February 20th.
To-day was an unlucky day. I felt tired, ill and hungry, and had arranged to talk with both Rykov, the President of the Supreme Council of People's Economy, and Krestinsky, the Commissar of Finance, at such awkward times that I got no tea and could get nothing to eat until after four o'clock. Two such talks on an empty stomach (for the day before I had had only a plate of soup and a little scrap of fish) were a little too much for me, and I fear I did not gather as much information as I should have collected under better conditions.
I had a jolly drive, early in the morning, through the Chinese Town, and out by the gate in the old wall, up Myasnitzkaya Street, and round to the right to a building that used to be the Grand Hotel of Siberia, a loathsome place where I once stayed. Here in the old days provincial merchants put up, who did not mind high prices and a superfluity of bugs. It has now been turned into a hive of office work, and is the headquarters of the Supreme Council of Public Economy, which, controlling production and distribution alike, is the centre of the constructive work going on throughout the country.
This Council, the theorists tell me, is intended to become the central organization of the state. The Soviets will naturally become less and less important as instruments of political transition as that transition is completed and the struggle against reaction within and without comes to an end. Then the chief business of the state will no longer be to protect itself against enemies but to develop its economic life, to increase its productivity and to improve the material conditions of the workers of whom it is composed. All these tasks are those of the Supreme Council of Public Economy, and as the bitterness of the struggle dies away this body, which came into being almost unnoticed in the din of battle, will become more and more important in comparison with the Soviets, whichwere in origin not constructive organizations but the instruments of a revolution, the hardest stages of which have already been accomplished.

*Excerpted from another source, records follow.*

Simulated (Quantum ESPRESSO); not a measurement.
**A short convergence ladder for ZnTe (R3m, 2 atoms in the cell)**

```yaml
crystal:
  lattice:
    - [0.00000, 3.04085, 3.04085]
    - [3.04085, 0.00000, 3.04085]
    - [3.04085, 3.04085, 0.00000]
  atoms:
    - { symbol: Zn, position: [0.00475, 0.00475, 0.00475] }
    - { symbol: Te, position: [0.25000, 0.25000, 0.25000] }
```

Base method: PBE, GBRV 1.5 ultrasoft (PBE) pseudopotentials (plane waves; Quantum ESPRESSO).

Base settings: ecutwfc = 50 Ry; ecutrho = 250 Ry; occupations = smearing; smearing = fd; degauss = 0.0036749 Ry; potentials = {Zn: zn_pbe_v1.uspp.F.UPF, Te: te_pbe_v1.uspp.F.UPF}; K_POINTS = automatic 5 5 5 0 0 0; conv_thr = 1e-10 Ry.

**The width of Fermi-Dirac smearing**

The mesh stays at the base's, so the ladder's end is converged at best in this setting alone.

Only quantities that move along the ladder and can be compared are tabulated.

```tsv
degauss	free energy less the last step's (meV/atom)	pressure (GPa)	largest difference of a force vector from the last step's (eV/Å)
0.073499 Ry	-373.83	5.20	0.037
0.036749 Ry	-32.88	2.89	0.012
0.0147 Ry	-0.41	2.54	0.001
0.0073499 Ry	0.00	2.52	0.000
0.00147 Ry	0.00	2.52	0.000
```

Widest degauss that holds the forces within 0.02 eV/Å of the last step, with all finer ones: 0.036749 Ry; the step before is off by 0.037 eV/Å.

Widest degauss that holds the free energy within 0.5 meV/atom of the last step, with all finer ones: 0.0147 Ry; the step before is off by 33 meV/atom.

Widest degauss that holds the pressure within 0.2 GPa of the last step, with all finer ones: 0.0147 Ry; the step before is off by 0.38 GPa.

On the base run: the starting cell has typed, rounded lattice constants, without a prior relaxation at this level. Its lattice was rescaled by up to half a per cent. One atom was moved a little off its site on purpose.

It is perhaps worth while to set out here the constitution of this Council. It is considered at present as the economic department of the All-Russian Central Executive Committee, to which, and to the Council of People's Commissaries, it is responsible. It regulates all production and distribution. It reports on the various estimates of the state budget and, in conjunction with the Commissariats of Finance and State Control, carries out the financing of all branches of public economy. It consists of 69 members, and is composed as follows:--Ten representatives from the All- Russian Executive Committee, thirty from the All-Russian Industrial Productive Union (a union of Trade Unions), twenty from the ten District Councils of Public Economy, two from the All-Russian Council of Workers' Cooperative Societies, and one representative each from the Commissariats of Supply, Ways of Communication, Labour, Agriculture, Finance, Trade and Industry, and Internal Affairs. It meets as a whole at least once in every month. The work of its members is directed by a Presidium of nine members, of which it elects eight, the President being elected by the All-Russian Central Executive Committee, and enjoying the rank of a People's Commissar or Minister.
I had a long talk with Rykov, the President, or rather listened to a long lecture by him, only now and then succeeding in stopping him by forcing a question into the thread of his harangue. He stammers a little, and talks so indistinctly that for the first time (No. The first time was when Chicherin gabbled through the provisions of the Brest Treaty at the fourth All-Russian Assembly.) I felt willing to forgive normal Russians, who nearly always talk as if they were in Petrograd and their listener in Vladivostok.